May 31, 2006

Happy Shiny Thoughts

Seven more days until vacation! Three of the days are exam days, which are minimum days for the students. Still a lot of work for me. I have a 18-point check list from admin. of things to do before I can leave next Friday. But this is a happy post. We are almost there.

I've knocked off most of the things on the list that was jumbling up my brain. In reviewing the list, I remembered I need to check up on that lack of payment issue. I did, actually, but I haven't hear anything. How could I forget to check on money that should be in my pocket? Maybe now that my brain isn't so jumbled...
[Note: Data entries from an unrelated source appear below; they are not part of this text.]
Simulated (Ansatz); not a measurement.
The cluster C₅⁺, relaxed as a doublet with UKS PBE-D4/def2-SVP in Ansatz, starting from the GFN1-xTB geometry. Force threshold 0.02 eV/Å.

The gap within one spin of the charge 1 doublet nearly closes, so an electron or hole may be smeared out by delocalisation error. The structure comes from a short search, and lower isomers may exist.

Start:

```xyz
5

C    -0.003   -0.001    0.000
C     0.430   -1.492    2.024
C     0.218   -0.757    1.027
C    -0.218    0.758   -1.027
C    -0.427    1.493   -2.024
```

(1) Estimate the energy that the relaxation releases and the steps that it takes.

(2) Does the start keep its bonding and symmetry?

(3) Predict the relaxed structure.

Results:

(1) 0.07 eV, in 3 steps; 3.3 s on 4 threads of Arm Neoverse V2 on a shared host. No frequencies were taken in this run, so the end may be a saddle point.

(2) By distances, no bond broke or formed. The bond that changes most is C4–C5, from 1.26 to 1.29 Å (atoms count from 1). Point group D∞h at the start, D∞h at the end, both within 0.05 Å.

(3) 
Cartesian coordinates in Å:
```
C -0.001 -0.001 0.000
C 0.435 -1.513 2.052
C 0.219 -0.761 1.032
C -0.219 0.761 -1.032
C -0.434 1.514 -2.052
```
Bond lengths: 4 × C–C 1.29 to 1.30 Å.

The yearbook signing party was yesterday. Overall, the yearbook turned out super cool (first year in full color!) and the party went off without a hitch. I've gotten a lot of compliments about the book and how the smoothly the event went. That's good. I don't think the administration nor many of the students had much faith in me when I took over the yearbook this year. All I can say is, we had some rocky roads this year and they are damn lucky they had me. I'm patting myself on the back. Pshaw! These people don't know my past. My past is full of yearbook strife, so full that when I left my last position, I said I'd never do it again.

BTW, I've got to stop saying I'm NEVER going to do something. That's a surefire way to end up doing it. Next thing you know I'm going to be living in California, working at a fast food restaurant to support my six kids. Help!

Last week I had a potentially bad experience with a parent. It never reached me, which is often the case, but I was consulted and gave my input. Or something like that. Today the coordinator who was orginally contacted told me she'd talked to the upset parent again, and everything is okay. (We appreciate him bringing this matter to attention. We're working together, here! Wish that could happen more.) She also passed on a compliment that I was the student's favorite teacher, which seems pretty bland, but the student is a tough one to get to know. For his parents to acknowledge it and pass it on, especially when I was at the top of their shit list last week, is major. I recognized the student's awesome personality in the first week of school, but he keeps it pretty buried. I've kept trying to draw him out all year, and mostly he doesn't let me. It's like this secret between us that he is a much cooler kid that he lets people know. You know, he's been one of my favorites of all time, so I am glad to know the feeling is mutual.

Seems like I should have some more happy thoughts.

Oh! I found $.06 today! Puttin' that in my new car fund.